To hear him tell it, he had no choice but to go public with his startling allegations against Gonzalez.

Last Saturday, just a few days after Gonzalez had announced her resignation, Harden sat at a long, polished-wood conference table in the downtown offices of his lawyers at Bickel and Brewer, a firm renowned for its barracuda tactics. Although he usually dresses impeccably in banker's pinstripes, Harden had gone casual this day, sporting a white, long-sleeved knit shirt and black jeans. He looked especially haggard, wearing the past few days like a mask.

During a seven-hour interview with the Dallas Observer, Harden spoke in detail for the first time about the events that prompted his decision to go public.

He even pondered aloud whether he should have just departed from DISD quietly without putting up a fight--thereby avoiding all the gossip and publicity.

"I'm just tired," he said with a shrug.
Harden's allegations first became public on September 12, when he filed a lawsuit in state district court. Harden, who is black, contended that Gonzalez, a Latina, slandered him, tried to force him to resign, and invaded his privacy by having a tracking device placed on his personal car.

Harden also claims in his suit that Gonzalez--with whom he once shared "a close professional and personal relationship"--ultimately pushed those ties too far. She whispered "lewd comments in his ear during important meetings," the suit claims, and sent him suggestive cards and notes, including one that read: "I've got those mean ol' low-down, wall-climbin', nail-bitin', teeth-gnashin', heart-breakin', mind-bendin', tear-jerkin', Lord I-miss-you-gotta-have-your-body blues!"

Those tawdry details ignited a firestorm on Dallas talk radio. Eagerly awaiting a he-said, she-said affair, radio callers enthusiastically debated whether a strapping 42-year-old man could possibly be the victim of sexual harassment. Women dug deep into the subtexts of the cards and notes Harden claims Gonzalez sent him, wondering just how far their relationship progressed.

Meanwhile, on the pavements in front of the DISD administration building on Ross Avenue, hundreds of racially motivated protesters have turned Harden into a symbol--of supposed attempts by blacks to discredit the popular superintendent.

Many Hispanics believe that Harden--whose own departments, which include management and maintenance, have become the subject of investigations by DISD and the FBI--has engineered a sinister plot to take down their charismatic leader before she uncovers his and other district administrators' misdeeds and illegal acts.

Conversely, some blacks cast Harden as a hero who represents their only opportunity to stop a systematic campaign to remove African-Americans from top positions at DISD.

A quiet man and 19-year veteran district employee who says he has never harbored any ambitions to lead the district, Harden was prepared to drop all of his claims against Gonzalez and turn over his evidence if the superintendent would, in exchange, simply resign.

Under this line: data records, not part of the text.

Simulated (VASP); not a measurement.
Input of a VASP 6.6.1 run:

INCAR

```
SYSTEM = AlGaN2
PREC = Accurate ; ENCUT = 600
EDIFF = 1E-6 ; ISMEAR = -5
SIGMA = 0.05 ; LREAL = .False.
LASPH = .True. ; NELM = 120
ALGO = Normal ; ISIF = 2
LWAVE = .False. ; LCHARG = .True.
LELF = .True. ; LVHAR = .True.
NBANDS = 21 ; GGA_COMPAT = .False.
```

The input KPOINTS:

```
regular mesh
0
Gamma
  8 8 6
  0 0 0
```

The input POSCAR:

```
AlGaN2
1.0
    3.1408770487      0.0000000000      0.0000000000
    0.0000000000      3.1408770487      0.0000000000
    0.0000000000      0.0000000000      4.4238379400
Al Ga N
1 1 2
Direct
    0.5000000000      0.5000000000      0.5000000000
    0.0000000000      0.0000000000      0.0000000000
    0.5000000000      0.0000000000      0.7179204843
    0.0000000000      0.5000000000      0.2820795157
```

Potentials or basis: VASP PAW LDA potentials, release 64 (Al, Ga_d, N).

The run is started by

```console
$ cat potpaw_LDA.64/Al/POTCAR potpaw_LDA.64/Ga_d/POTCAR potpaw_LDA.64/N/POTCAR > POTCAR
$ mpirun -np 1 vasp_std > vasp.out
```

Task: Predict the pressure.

Harden thought Gonzalez had fulfilled her part of the bargain last Tuesday night when the superintendent delivered a tear-filled statement announcing her resignation. "This day-by-day character assassination must stop," she said in a televised press conference in which she denied all of Harden's allegations. "The school district and the city are suffering for it. And I cannot allow it to continue."

But within hours, Gonzalez had changed her mind. She spoke directly to board members on Wednesday and managed to convince a majority of them to grant her a reprieve. Trustees voted that night in a marathon closed-door meeting to suspend her with pay for 30 days.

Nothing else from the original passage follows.